Such was our love for the trusty pillows, we soldiered on with them. They provided adequate cover for Levi as we bunkered him down behind a wall of pillows in the first four months when I left for work in the morning. As he slept between us, the pillows were a comfortable barrier which prevented him from rolling over.
Them trusty pillows also saw through some difficult periods in the last year when Michele had to tend to Levi alone while nursing a raging fever, and likewise, Levi too when a life-threatening 40 degrees fever brought down a laughing, excitable baby to a crying mess.

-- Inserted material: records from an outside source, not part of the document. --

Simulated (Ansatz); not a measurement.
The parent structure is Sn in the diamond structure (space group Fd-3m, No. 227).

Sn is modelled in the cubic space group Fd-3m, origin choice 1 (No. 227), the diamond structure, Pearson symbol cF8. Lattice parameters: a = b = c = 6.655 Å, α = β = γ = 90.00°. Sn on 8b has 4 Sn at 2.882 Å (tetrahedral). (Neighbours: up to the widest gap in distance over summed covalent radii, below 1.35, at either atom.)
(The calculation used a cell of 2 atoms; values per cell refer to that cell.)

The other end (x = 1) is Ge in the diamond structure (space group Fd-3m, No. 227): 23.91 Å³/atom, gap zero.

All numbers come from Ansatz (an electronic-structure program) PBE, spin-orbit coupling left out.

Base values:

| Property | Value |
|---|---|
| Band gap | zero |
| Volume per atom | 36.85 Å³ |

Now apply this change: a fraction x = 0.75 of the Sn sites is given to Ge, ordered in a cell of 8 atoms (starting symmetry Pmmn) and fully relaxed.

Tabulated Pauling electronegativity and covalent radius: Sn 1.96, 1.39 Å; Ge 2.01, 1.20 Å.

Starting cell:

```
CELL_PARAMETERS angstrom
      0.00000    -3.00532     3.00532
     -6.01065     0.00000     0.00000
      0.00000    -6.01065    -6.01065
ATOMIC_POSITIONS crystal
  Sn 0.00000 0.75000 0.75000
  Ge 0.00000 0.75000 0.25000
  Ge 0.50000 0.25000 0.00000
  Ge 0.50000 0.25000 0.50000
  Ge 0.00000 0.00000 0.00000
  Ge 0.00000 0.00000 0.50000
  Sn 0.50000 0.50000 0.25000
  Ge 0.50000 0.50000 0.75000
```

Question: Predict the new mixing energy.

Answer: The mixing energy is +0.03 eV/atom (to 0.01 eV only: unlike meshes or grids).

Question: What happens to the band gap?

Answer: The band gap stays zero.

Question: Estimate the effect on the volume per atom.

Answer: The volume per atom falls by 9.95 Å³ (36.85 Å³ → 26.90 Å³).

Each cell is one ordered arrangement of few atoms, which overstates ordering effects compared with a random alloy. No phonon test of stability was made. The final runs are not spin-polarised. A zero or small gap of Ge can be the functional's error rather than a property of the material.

A future with our new pillows
It’s amazing what the old pillows saw in the last eleven months, let alone their entire life cycle. Michele and I were extremely sad to see them go into the waste for they were past their use-by date and were beginning to look quite – for the lack of a better word – mouldy.
Our new pillows were purchased during a pillow sale. Polyester filled and lined, they cost $5 for a set of three. They were never able to replace the memories of our old pillows but will be around enough to watch Levi take his first steps and perhaps participate in another threesome with Michele and I as we try for a second child.
There’s a good reason why they were priced so cheaply. After a few nights sleeping in them, Michele and I found ourselves fluffing them up more often than not as they didn’t fill up as easily.
Just like any new relationship, however, these pillows will require time to get used to us and our habits.
Until then, we’d just have to keep wondering how much more comfortable our nights of sleep would be had we paid $70 for a top of the line pillow.